Introductory stats books begin with the coin flip to introduce the binomial distribution. In R we can easily simulate an outcome from such a random variable \(Y \sim Binomial(1, p)\) doing something like this:

p <- 0.5

Y <- rbinom(1, size = 1, prob = p)

But a coin flip in reality is a lot more complicated: we might consider the initial force, the height of the toss, the spin, and the weight of the coin.

Bird behavior combined with the observation process presents a more complicated system, that is often treated as a mixture of a count distribution and a detection/nondetection process, e.g.:

This looks not too complicated, corresponding to the true abundance being a random variables \(N \sim Poisson(DA)\), while the observed count being \(Y \sim Binomial(N, pq)\). This is the exact simulation that we need when we want to make sure that an estimator can estimate the model parameters (lambda and prob here). But such probabilistic simulations are not very useful when we are interested how well the model captures important aspects of reality.

Going back to the Poisson–Binomial example, N would be a result of all the factors influencing bird abundance, such as geographical location, season, habitat suitability, number of conspecifics, competitors, or predators. Y however would largely depend on how the birds behave depending on timing, or how an observer might detect or miss the different individuals, or count the same individual twice, etc.

Therefore the package has layers, that by default are conditionally independent of each other. This design decision is meant to facilitate the comparison of certain settings while keeping all the underlying realizations identical, thus helping to pinpoint effects without the extra variability introduced by all the other effects.

The conditionally independent layers of a bSims realization are the following, with the corresponding function:

  1. landscape (bsims_init),
  2. population (bsims_populate),
  3. behavior with movement and vocalization events (bsims_animate),
  4. the physical side of the observation process (bsims_detect), and
  5. the human aspect of the observation process (bsims_transcribe).

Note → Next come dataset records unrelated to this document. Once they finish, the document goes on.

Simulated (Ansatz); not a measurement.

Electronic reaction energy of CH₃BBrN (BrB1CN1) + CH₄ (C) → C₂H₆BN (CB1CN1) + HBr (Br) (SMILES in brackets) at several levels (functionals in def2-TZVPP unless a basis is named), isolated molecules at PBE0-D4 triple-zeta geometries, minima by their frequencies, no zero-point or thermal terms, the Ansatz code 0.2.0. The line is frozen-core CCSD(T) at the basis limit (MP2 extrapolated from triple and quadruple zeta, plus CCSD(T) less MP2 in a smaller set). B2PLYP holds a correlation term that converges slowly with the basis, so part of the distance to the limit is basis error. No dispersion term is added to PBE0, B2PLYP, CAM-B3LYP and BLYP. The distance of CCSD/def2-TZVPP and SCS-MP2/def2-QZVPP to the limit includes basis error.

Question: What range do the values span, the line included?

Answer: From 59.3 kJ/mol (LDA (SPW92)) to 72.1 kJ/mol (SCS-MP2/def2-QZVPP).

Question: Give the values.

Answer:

See this example as a sneak peek that we’ll explain in the following subsections:

Landscape

The bsims_ini function sets up the geometry of a local landscape. The extent of the landscape determines the edge lengths of a square shaped area. With no argument values passed, the function assumes a homogeneous habitat (H) in a 10 units x 10 units landscape, 1 unit is 100 meters. Having units this way allows easier conversion to ha as area unit that is often used in the North American bird literature. As a result, our landscape has an area of 1 km\(^2\).

The road argument defines the half-width of the road that is placed in a vertical position. The edge argument defines the width of the edge stratum on both sides of the road. Habitat (H), edge (E), and road (R) defines the 3 strata that we refer to by their initials (H for no stratification, HER for all 3 strata present).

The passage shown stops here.